The Emotion of VMotion…
A lot has been said about the wonders of workload VM portability.
Within the construct of virtualization, and especially VMware, an awful lot of time is spent on VM Mobility but as numerous polls and direct customer engagements have shown, the majority (50% and higher) do not use VMotion. I talked about this in a post titled “The VM Mobility Myth:”
…the capability to provide for integrated networking and virtualization coupled with governance and autonomics simply isn’t mature at this point. Most people are simply replicating existing zoned/perimertized non-virtualized network topologies in their consolidated virtualized environments and waiting for the platforms to catch up. We’re really still seeing the effects of what virtualization is doing to the classical core/distribution/access design methodology as it relates to how shackled much of this mobility is to critical components like DNS and IP addressing and layer 2 VLANs. See Greg Ness and Lori Macvittie’s scribblings.
Furthermore, Workload distribution (Ed: today) is simply impractical for anything other than monolithic stacks because the virtualization platforms, the applications and the networks aren’t at a point where from a policy or intelligence perspective they can easily and reliably self-orchestrate.
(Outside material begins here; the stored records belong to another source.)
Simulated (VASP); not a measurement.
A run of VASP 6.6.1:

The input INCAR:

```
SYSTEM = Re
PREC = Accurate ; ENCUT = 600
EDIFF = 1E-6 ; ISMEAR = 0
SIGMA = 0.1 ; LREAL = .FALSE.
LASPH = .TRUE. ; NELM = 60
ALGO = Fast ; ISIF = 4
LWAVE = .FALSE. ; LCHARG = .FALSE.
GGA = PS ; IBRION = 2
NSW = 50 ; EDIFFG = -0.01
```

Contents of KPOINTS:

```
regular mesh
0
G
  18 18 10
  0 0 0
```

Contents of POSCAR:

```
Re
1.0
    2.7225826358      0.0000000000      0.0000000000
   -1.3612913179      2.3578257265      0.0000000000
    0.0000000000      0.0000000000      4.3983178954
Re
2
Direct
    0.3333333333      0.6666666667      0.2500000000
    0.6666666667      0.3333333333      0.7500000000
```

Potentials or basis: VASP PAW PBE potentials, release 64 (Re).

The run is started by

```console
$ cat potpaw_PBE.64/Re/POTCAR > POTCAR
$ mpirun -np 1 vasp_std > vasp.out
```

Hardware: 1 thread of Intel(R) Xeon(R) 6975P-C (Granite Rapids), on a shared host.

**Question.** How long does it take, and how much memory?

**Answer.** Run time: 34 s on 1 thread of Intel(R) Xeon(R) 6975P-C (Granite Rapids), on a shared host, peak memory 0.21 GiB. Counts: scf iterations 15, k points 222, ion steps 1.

That last point about “monolithic stacks” described what I talked about in my last post “Virtual Machines Are the Problem, Not the Solution” in which I bemoaned the bloat associated with VM’s and general purpose OS’s included within them and the fact that VMs continue to hinder the notion of being able to achieve true workload portability within the construct of how programmatically one might architect a distributed application using an SOA approach of loosely coupled services.
Combined with the VM bloat — which simply makes these “workloads” too large to practically move in real time — if one couples the annoying laws of physics and current constraints of virtualization driving the return to big, flat layer 2 network architecture — collapsing core/distribution/access designs and dissolving classical n-tier application architectures — one might argue that the proposition of VMotion really is a move backward, not forward, as it relates to true agility.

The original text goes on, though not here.